I recently encountered a MCQ question which goes like this:
Let $X_1,X_2,…,X_n$ be independent random samples from $N(\theta,\theta)$, where both the mean and variance are $\theta$, where $\theta$ is unknown. Then which of the following statements is/are true?
(a) $\sum (X_i)^2$ is sufficient for $\theta$
(b) $\sum (X_i)$ is sufficient for $\theta$
(c) [$\sum (X_i)$,$\sum (X_i)^2$] is sufficient for $\theta$
(d) Sufficient statistics does not exist.
My Attempt: Using the factorization theorem,
$$f(x_i,\theta) = \frac{1}{\sqrt{2\pi\theta}} e^\frac{-(x_i-\theta)^2}{2\theta}$$
$$\prod f(x_i,\theta) = \prod_{i=1}^{n} \frac{1}{\sqrt{2\pi\theta}} e^\frac{-(x_i-\theta)^2}{2\theta}
= (\frac{1}{\sqrt{2\pi\theta}})^n e^\frac{-\sum_{i=1}^{n} (x_i-\theta)^2}{2\theta} \\
=(\frac{1}{\sqrt{2\pi\theta}})^n (e^\frac{-\sum_{i=1}^{n} (x_i)^2}{2\theta}e^\frac{-\theta}{2}) e^{\sum_{i=1}^{n} (x_i)}
= f_1(t,\theta) f_2(x_i)$$ where $T=\sum_{i=1}^{n}(X_i)^2$.
Thus, the statistic $T$ is sufficient for $\theta$, implying (a) is ture and (d) is false.
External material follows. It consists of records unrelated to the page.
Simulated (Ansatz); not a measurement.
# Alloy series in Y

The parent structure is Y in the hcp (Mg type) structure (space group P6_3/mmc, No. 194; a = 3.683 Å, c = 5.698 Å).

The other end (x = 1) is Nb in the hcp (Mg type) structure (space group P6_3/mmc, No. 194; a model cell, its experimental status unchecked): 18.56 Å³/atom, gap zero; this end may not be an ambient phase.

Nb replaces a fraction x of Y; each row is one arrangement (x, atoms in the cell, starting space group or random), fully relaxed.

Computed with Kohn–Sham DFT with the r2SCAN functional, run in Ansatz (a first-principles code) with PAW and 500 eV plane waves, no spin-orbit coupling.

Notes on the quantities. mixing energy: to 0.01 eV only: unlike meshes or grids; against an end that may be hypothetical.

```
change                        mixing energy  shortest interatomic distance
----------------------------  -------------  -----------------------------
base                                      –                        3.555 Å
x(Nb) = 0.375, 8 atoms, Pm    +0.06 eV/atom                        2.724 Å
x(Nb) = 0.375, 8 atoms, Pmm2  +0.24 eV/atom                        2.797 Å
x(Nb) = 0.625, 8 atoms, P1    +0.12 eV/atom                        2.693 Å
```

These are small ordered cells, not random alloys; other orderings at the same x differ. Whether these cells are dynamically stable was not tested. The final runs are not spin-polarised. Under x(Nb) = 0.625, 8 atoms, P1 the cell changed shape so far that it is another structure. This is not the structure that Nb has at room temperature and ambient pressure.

However, the answer for the MCQ is given as (a), (b) and (c). I am not able to prove (b) and (c) using the factorization theorem. Please help.
Best Answer
In the case where the parametric family is normal with unknown mean $\mu$ and variance $\sigma^2$, we already know that a sufficient statistic (indeed, joint MLE) is $T = (\hat \mu, \hat \sigma)$ where $$\hat \mu = \bar X, \quad \hat \sigma^2 = \frac{1}{n} \sum_{i=1}^n (X_i - \bar X)^2.$$ So when we have the additional constraint that $\mu = \sigma^2$, we immediately know that at least some data reduction is attainable through $T$, which excludes answer choice (d). Even more trivially, the sample itself is a trivial sufficient statistic in which no data reduction occurs.
Moreover, if you found that $\sum X_i^2$ is sufficient for $\theta$, then you already know that $(c)$ in addition to $(a)$ must be true, since knowledge of $(c)$ gives full knowledge of $(a)$.
The only remaining issue is determining whether $\sum X_i$ alone is sufficient for $\theta$; that is to say, the truth of choice $(b)$ must be ascertained. The joint density is, as you computed,
$$\begin{align} f(\boldsymbol x) &= (2\pi)^{-n/2} \theta^{-n} \exp \left( -\sum_{i=1}^n \frac{(x_i - \theta)^2}{2\theta}\right) \\ &= (2\pi)^{-n/2} \theta^{-n} \exp \left( - \frac{1}{2\theta} \sum_{i=1}^n (x_i^2 - 2\theta x_i + \theta^2) \right) \\ &= (2\pi)^{-n/2} \theta^{-n} e^{-\sum X_i^2/(2\theta)} e^{\sum X_i} e^{-n\theta/2}, \end{align}$$ so for the choice $$h(\boldsymbol x) = (2\pi)^{-n/2} e^{\sum X_i}, \\ T(\boldsymbol x) = \sum X_i^2, \\ g(T \mid \theta) = \theta^{-n} e^{-T/(2\theta)} e^{-n\theta/2},$$
the factorization theorem shows that $\sum X_i$ is not sufficient for $\theta$; hence $(b)$ is false.
In case there is doubt about $(b)$ being false, we can easily construct two distinct samples for which the sample totals are equivalent, but the sum of squares are not. For instance,
$$\boldsymbol x = (1, 2, 3, 2, 6), \quad \boldsymbol x^* = (1, 2, 3, 4, 4)$$ both have a sample total of $14$, but the sum of squares are $54$ and $46$, respectively. Since we already proved that the sum of squares is sufficient for $\theta$, if I told you that the sample total is $14$, you could not tell me whether the sample's sum of squares is, for instance, $54$ or $46$, because both of these values could have arisen from a sample with total $14$. Consequently, having only the knowledge of the sample total is not enough to preserve all of the information about $\theta$ that was present in the sample itself.